Bez Idakula is a changed man.
In an Instagram post chronicling his humble beginnings and to herald his latest project, The Light, an 11-tracker, he wrote: “I realized that this journey was never just about me, but much more about others…I realized that the success of other people are [sic] tied to me. If I fail to reach the peak of my potential, I will deny many that would have come up through me. This changed my life…”
Such lofty aspirations, but why begrudge a man—and a great singer at that—what he sets his priorities as? And if tucked within the folds of those aspirations is good music, then all the better.
Bez’s last project was in 2016. The album, Gbagyi Child, though boasting a broader soundscape from 2011’s superb Super Sun, often floundered under the weight of its own ambitions. In the same Instagram post mentioned earlier, Bez made a startling confession: “I recorded ‘Gbagyi Child’ in 2013 but it took 3 years to release it. I had moved on from the music cos it didn’t connect with me…I was not inspired and I questioned the zeal to be and strive for more.”
That admission will resonate with most people: the dark, blurry days when all we see and know are problems, limitations, regrets, heart break, grief. When all we seek and crave is light.
On the album opener, ‘Better Days’, Bez preaches optimism whilst delivering his verses in an uncharacteristic patois; he urges the listener to not retreat and surrender.
‘High’, first released in 2017, follows in the same vein. It’s a jubilant tune of thumping drums and rousing singing.
On the nostalgic ‘Beauty’, Bez enlists the services of Lagos-based Highlife Fusion band The Cavemen to remind listeners that “beauty is coming our way.”
As regards the past and current issues that continue to bedevil the Nigerian polity, every artist has felt the pressing need to drop their two cents. Bez is no different. But what he does differently—and successfully—is to look inward and present a truer version of how we are all complicit in our quagmire.
“Guns are blazing in the day now/Bombs are blowing up the night/Children taken while they’re sleeping/While everybody looks away/I look away o/I look away,” he wails on ‘Look Away’. A reminder—or reprimand, if you like—that nothing changes unless we begin to do something, and most importantly, the right things.
Journeying through Bez’s discography, there’s always love, of the romantic kind, waiting to be bumped into. And on The Light, there are quite a few delicate and delightful ones.
‘Far Away’ channels Fela as Bez sings longingly about a loved one separated from him by distance. ‘Go Go Go’ is a playful, highlife-flavoured number. With his typical soothing voice, Bez promises lasting love on the earworm ‘Dey for You’.

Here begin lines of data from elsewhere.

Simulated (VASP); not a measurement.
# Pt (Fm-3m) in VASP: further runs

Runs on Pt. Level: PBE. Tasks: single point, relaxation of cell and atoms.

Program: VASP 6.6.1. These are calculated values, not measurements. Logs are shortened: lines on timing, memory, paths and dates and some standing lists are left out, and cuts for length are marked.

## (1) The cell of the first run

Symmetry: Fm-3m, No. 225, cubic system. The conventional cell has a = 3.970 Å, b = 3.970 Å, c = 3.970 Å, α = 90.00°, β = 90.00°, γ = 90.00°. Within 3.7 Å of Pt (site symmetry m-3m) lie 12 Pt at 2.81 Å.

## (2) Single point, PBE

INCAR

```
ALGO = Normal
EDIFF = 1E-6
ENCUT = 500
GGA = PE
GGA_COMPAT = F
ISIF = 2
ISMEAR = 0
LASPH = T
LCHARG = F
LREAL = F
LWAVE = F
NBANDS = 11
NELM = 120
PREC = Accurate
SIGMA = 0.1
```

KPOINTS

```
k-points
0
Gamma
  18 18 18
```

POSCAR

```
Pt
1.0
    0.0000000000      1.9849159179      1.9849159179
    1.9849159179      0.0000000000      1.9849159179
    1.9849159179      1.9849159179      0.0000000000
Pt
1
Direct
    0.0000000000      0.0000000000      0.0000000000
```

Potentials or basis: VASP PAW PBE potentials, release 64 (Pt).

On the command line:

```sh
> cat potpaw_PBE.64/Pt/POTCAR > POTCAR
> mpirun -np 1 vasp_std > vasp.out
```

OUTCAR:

The album comes to an end with a track that shares the same title as the album. It’s a lyric-less, only drums-and-electric-guitars groovy tune lasting four minutes and few seconds.
It’s fair to assume Bez wanted to make a statement with the track: He has sung enough words—pulled you gently through protest and love and optimism—and if still, you fail to get the message, he’d reiterate, this time eschewing words: he has gotten his groove back.